Posted on 01/10/2011 4:36:56 PM PST by KevinDavis
For more than a decade, several teams have assessed designs for a long-duration free-space human habitat beyond low Earth orbit (LEO), building upon years of hard-won experience with the International Space Station (ISS). These systems would enable multiple achievements for science and human space flight. Most were intended to be deployed using available or near-future capabilities within about a decade after funding begins and serve as the first major human stepping stone beyond LEO. Last year, Thronson and Talay summarized work up to that time on expandable or inflatable concepts for deployment at an Earth-Moon (E-M) L1 or L2 location (see Gateway architectures: a major Flexible Path step to the Moon and Mars after the International Space Station?, The Space Review, February 8, 2010). Here we summarize our teams more recent work both on a long-duration human habitat that could be deployed beyond LEO within a decade and on the priority goals that such a habitat might accomplish. Particulars of this and other concepts for human operations in cis-lunar space are posted at www.futureinspaceoperations.com, will be presented at professional conferences, and detailed in future publications by our group.
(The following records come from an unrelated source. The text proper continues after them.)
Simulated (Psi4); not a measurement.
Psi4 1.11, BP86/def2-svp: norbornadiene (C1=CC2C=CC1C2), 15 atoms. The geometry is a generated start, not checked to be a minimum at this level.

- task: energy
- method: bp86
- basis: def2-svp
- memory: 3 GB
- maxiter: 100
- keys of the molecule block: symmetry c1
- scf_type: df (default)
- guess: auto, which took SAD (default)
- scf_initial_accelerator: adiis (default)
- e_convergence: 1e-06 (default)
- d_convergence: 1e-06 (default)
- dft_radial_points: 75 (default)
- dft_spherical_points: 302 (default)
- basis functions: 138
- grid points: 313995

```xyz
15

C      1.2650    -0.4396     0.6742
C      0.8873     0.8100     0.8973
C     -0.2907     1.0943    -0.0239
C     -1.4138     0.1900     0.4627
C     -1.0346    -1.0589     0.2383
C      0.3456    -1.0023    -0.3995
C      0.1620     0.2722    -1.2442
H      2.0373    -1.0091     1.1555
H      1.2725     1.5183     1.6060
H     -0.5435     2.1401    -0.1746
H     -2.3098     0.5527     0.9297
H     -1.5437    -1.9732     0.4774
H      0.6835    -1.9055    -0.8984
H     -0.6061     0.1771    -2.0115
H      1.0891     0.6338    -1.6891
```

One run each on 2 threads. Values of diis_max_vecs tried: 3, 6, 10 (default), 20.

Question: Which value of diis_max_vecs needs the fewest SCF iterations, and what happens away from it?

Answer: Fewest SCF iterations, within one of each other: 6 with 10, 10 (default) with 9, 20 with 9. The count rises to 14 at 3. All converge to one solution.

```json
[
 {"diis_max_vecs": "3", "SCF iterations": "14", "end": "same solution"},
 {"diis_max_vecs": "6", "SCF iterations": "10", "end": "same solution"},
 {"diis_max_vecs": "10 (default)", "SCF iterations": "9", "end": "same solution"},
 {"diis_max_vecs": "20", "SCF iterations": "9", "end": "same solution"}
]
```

(Excerpt) Read more at thespacereview.com ...
The sooner we get off this rock the less liberal BS our great grandchildren will have to deal with.
I agree...
With a real Orion spacecraft in the works and the SLS to launch it on (DIRECT 3.x Jupiter derivative), there’ll be an infratructure to support doing this.
Without a spacecraft and launch vehicle, it’d just be fairy dust.
Still, I gotta wonder how well a space voyage to an empty place in space will sell to the public, no matter what its utility. In support of a moon base, maybe.